After that, I went to Session H8 which was about cosmic rays. It began at 11:00, and the first talk was titled “The Highest Energy Gamma Rays from Gamma Ray Bursts”, and was given by Brenda Dingus of the University of Washington-Madison. It was in a medium sized room. Brenda had a red silk scarf, and was talking about gamma rays. Gamma-ray bursts are equally likely to occur from any part of the sky, are detected by satellites about once per day, and emit most of their energy in a few seconds. Therefore, a detector with a large field of view and high duty factor is essential for observing gamma-ray bursts. They could be formed by two neutron stars colliding, or the hypernovic model. The spectrum has two humps. The TeV photons (gamma ray photons) have to be produced nearby since they can be destroyed on route. They talked about a new detector called Milagro which is a bunch of detectors in a pond of water.

The next talk, H8-2, was titled “Gamma Ray Observations of Supernova Remnants”, and was given by James Buckley of Washington University. James Buckley, a man with a red beard, discussed gamma rays from supernova remnants. Despite the growing evidence for shock acceleration of electrons in supernova remnants (SNR), there is still no direct evidence pointing unambiguously to SNR as sources of cosmic-ray nuclei. It’s hard to sum two spectral components, and get a convex spectrum which is what this is. The simplest model is the leaky box model, where the electrons bounce around in a magnetic field, and every so often, they escape. The escape rate is energy dependent.

After those two talks, I left H8, and went to another session, H14, which was about solar wind. I entered at 12:12, which was the beginning of H14-3. I chose it mainly because it had a neat title, which was “Winds that Sail on Starlight”. The talk was given in a small room by Stan Owacki, a hefty man with a mustache. Hot, massive, luminous stars have very strong stellar winds, with flow speeds of about one percent of the speed of light, and mass loss rates sometimes a billion times that of the solar wind. He talked about the nonlinear coupling between driving and acceleration of solar wind. There are many models. Stellar winds are the continuous outflowing of gas from a star. The Sun has a hot corona. It’s velocity is the speed of sound in the corona. The sun will lose only 1/1000 of one percent of its mass through solar wind in its lifetime. He talked about hot stars. Some of these stars lose up to four solar masses per year. These stars are a million times as bright as the Sun. They only live 10 million years, and lose half their mass from stellar wind. Solar sails catch light, not wind! It is the momentum of light, not solar wind, that could theoretically be used to propel spacecraft. Despite this, the Sun’s light doesn’t drive solar wind because only one photon in a million interacts with a molecule of solar wind. In hot stars, it does drive it. In hot stars, the hydrogen is ionized. When an electron is placed in an atom, it becomes 10^8 more efficient at scattering photons.

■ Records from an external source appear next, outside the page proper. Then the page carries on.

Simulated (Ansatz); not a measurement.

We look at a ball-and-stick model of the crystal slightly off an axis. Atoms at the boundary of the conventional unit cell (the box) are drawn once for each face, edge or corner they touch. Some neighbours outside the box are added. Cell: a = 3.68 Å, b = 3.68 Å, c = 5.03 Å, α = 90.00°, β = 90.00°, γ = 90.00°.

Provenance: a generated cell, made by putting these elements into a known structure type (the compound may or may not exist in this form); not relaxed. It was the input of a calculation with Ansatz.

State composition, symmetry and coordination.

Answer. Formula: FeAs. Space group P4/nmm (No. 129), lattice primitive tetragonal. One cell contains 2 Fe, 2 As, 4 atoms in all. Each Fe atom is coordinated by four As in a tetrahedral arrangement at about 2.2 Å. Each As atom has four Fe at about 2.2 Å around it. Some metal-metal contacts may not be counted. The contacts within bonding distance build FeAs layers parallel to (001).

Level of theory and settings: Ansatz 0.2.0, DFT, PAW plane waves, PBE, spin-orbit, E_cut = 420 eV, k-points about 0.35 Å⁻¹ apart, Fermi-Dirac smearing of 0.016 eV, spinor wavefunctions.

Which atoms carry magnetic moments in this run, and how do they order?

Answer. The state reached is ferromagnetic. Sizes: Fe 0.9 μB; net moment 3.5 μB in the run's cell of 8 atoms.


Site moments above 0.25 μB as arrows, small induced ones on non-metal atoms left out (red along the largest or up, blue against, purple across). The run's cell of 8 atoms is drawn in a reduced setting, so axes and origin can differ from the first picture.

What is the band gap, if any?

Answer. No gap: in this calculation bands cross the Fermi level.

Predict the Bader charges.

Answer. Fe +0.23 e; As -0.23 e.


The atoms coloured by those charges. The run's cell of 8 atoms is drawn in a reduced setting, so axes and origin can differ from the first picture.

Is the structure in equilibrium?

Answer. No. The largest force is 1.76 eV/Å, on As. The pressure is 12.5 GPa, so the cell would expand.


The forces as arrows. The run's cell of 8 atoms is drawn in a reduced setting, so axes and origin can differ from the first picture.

After the hefty guy’s talk, someone asked a question “Isn’t the acceleration of the solar wind a mystery?”, and an old guy said “No, we understand that”. The host of the session said, “What is the magnetic carpet?” and the old guy said, “It’s just a new name”. The host then said, “In my field, we re-invent the black hole every three years.” Everyone laughed.

The next talk, H14-4, was titled “Comparative Magnetospheric Physics: Earth and Other Planets”, and was given by Barry Mauk from The Johns Hopkins University Applied Physics Laboratory. Barry, a man in a brown suit, talked about solar system plasmas, such as the auroa borealis. Solar system plasmas can be viewed as laboratories for the study of astrophysical plasma system because they can be with a wide variety of techniques which include spacecraft. We have explored with Voyager 2, Pioneer 10, and Galileo some of these different but similar environments. We can compare the interaction of the magnetosphere with the solar wind for different planets. The auroa borealis is large scale. It’s highly structured in space and time. The electric current travels along magnetic field lines, interacts with local plasma, and sends electrons down which cause the optical emission. The solar wind is the energizing source. Solar particles do not interact with the atmosphere to cause the auroa borealis. The particles causing the emissions come from the ionosphere. They are accelerated back and forth. The solar wind powers this dynamo. It’s unfortunate that if you pick up any encyclopedia, it’ll say that particles from the Sun cause the optical emissions, which is not true. Voyager and Galileo saw electron beams near Io. The Jovian auroa is a signature of Jupiter trying to speed up its near space environments. Earth has a solar wind driven magnetosphere. Jupiter has a rotational driven magnetosphere. Like other people, his planned talk was to long. People should time their talks before they give them.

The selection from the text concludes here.